Then I was turned on to Chivas Regal by my father-in-law and I remembered again how much I liked Scotch. It wasn’t until I really got into Scotch that I realized the diversity of it. I had always stuck to the Speysides, or blends without even knowing I was doing it. You all may remember that I went to the Whiskey Extravaganza down in Dallas last May. While there I was introduced to all of the whisky regions. I loved them all…but one. Islay! I felt as if I’d taken a drink of a fireplace that had been soaked in iodine. I hated it.

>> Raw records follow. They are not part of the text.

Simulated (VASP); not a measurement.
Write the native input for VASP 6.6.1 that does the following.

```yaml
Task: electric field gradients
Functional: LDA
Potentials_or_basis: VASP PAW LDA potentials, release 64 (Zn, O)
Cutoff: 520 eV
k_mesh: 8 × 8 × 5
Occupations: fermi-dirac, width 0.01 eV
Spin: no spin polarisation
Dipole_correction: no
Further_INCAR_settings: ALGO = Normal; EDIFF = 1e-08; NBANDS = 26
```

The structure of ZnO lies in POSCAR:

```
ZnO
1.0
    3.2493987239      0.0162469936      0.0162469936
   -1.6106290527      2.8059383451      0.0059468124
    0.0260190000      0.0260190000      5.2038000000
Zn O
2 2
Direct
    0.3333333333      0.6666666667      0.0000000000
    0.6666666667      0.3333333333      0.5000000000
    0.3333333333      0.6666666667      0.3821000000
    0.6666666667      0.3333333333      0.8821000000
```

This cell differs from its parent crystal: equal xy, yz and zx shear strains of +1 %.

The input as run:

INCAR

As a blogger I get samples from all over the place and since the Extravaganza I’ve had a few peated sample com across the table. Each time I’d look at them in horror and have to talk myself into it. I should mention that while I hated peat, Rick loved it and would be excited each time we received a peated whiskey to sample. After a while though I realized that I was starting to develop a taste for them.
Then, on New Year’s Eve I decided to take the plunge. When Rick arrived he and I went to the local liquor store to purchase a bottle. Knowing me, he started looking at the tamer stuff while I was looking for Lagavulin, Ardbeg, or Laphroaig. In that order. I finally found the Ardbeg at the second store, I debated continuing my search but figured rightly that it would be fruitless in my small town. We took it home and cracked it open.
I’ll start this by saying that I am a convert, I loved the Ardbeg. I may never go back to un-peated whisky again. The Ardbeg is phenomenal. From the nose to the finish. I admit when I first poured this I was really put off by the color. It was so light that if I had poured it into a wineglass it could have been mistaken for white wine.
The color is completely forgotten though as you inhale the sweet peat, pepper, fruit and vanilla. It was surprising to find that while I could definitely smell the peat, it did not overpower the more delicate floral notes.
The first sip is sublime. It starts off slow and sweet and ramps up into the peat. The pepper and brininess come through as well, with just a touch of iodine. It finishes long and smooth and seems to burn up from the stomach, instead of on the way down. Not indeigestion, but just the warmth from the alcohol.